A Linear-Time Algorithm for Minimum $k$-Hop Dominating Set of a Cactus Graph

TL;DR

This paper introduces a linear-time algorithm for finding minimum $k$-hop dominating sets specifically in cactus graphs, improving efficiency over previous methods and utilizing a reduction to the piercing circular arcs problem.

Contribution

It presents the first linear-time algorithm for minimum $k$-hop dominating sets in cactus graphs, reducing the problem to a circular arcs piercing problem with an optimized solution.

Findings

Linear-time algorithm for cactus graphs.

Reduction to piercing circular arcs problem.
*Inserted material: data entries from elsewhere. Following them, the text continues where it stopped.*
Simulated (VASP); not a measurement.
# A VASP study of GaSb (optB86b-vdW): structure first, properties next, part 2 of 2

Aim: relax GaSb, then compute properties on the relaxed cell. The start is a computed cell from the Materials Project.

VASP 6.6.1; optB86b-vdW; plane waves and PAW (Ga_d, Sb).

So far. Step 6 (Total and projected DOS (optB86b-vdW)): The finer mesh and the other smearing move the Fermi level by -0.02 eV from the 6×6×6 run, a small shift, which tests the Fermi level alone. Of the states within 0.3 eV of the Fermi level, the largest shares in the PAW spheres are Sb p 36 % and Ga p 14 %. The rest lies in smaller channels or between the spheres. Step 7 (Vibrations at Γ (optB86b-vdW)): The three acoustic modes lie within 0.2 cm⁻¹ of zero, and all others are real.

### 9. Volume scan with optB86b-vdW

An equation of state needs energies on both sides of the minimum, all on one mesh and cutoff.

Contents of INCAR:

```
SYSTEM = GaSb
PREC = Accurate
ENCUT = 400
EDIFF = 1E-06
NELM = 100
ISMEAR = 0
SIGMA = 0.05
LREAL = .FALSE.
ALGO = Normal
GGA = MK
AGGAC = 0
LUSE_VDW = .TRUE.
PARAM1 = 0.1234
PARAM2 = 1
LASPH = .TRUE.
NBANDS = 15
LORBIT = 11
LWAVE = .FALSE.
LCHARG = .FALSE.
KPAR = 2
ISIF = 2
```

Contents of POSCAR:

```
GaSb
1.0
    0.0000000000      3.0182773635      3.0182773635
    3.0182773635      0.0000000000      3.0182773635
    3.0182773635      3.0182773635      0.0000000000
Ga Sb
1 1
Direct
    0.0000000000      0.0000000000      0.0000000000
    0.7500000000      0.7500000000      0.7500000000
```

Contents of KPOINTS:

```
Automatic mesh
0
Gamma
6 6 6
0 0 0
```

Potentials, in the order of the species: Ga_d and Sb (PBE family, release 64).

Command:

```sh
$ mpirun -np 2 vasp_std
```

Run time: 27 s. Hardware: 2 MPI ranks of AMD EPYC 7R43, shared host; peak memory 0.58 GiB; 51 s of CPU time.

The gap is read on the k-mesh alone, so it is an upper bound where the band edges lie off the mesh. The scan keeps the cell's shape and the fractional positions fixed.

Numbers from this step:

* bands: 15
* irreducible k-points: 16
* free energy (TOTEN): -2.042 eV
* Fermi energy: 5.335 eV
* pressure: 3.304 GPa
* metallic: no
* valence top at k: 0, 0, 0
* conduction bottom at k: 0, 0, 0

Improved over previous $O(n\log n)$ algorithm.

Abstract

Given a graph $G=(V,E)$ and an integer $k \ge 1$, a $k$-hop dominating set $D$ of $G$ is a subset of $V$, such that, for every vertex $v \in V$, there exists a node $u \in D$ whose hop-distance from $v$ is at most $k$. A $k$-hop dominating set of minimum cardinality is called a minimum $k$-hop dominating set. In this paper, we present linear-time algorithms that find a minimum $k$-hop dominating set in unicyclic and cactus graphs. To achieve this, we show that the $k$-dominating set problem on unicycle graph reduces to the piercing circular arcs problem, and show a linear-time algorithm for piercing sorted circular arcs, which improves the best known $O(n\log n)$-time algorithm.